Saturday, 10 November 2018

Goring Gap and Brooklands Park

My patching fuel gauge blinking with depleted enthusiasm, I just about managed to get up to the Gap for 07:30, hoping for further activity on the sea. Within half an hour the sole bird recorded moving was a distant eastbound Great Crested Grebe. There were barely even any waders on the beach, a single Grey Plover, a flock of 22 Dunlin, a couple of Turnstones and a Little Egret being the only birds feeding. Quite frankly pissed off at the Gap being reverted to a bird exclusion zone, I moped around The Plantation for a while, where there was a clear arrival of Goldcrests, around 20 in all, their whispy exchanges doing something to brighten my depressed outlook but not enough to inspire a full circuit of the site.
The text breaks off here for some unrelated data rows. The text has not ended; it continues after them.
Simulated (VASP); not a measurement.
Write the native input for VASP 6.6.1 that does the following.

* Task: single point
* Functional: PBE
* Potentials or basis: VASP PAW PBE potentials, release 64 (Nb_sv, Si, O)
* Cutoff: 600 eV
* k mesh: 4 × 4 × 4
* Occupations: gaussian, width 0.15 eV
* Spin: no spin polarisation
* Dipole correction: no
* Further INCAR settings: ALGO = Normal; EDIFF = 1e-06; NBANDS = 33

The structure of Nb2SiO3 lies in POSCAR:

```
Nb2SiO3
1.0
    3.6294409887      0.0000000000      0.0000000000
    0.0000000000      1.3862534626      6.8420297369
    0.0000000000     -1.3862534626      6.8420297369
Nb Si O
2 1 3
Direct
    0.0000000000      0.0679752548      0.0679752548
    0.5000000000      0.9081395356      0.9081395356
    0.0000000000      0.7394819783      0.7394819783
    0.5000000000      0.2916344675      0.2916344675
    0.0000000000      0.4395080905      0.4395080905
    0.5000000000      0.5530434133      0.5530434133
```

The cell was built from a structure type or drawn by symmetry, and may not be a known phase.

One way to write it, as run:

News from Gareth and Paul James at BrooklandsPark of a Pallas's Warbler made me at once glad for these gents and shamefully bitter that it was not among my Goldcrests. I snapped out of it and drove over there, luckily getting a few nice views along the road to the sewage works there before it went missing. Also present were very good numbers of Goldcrests, two Firecrests, a Chiffchaff, two redpolls and a Grey Wagtail. Mingling with the loose crowd reminded me to appreciate the value of being around other birders - the Gap has been a bit of a lonely vigil this year, myself usually being the only birder present in the mornings, and, sadly, conversation with dog-walkers is just as likely to irk as uplift.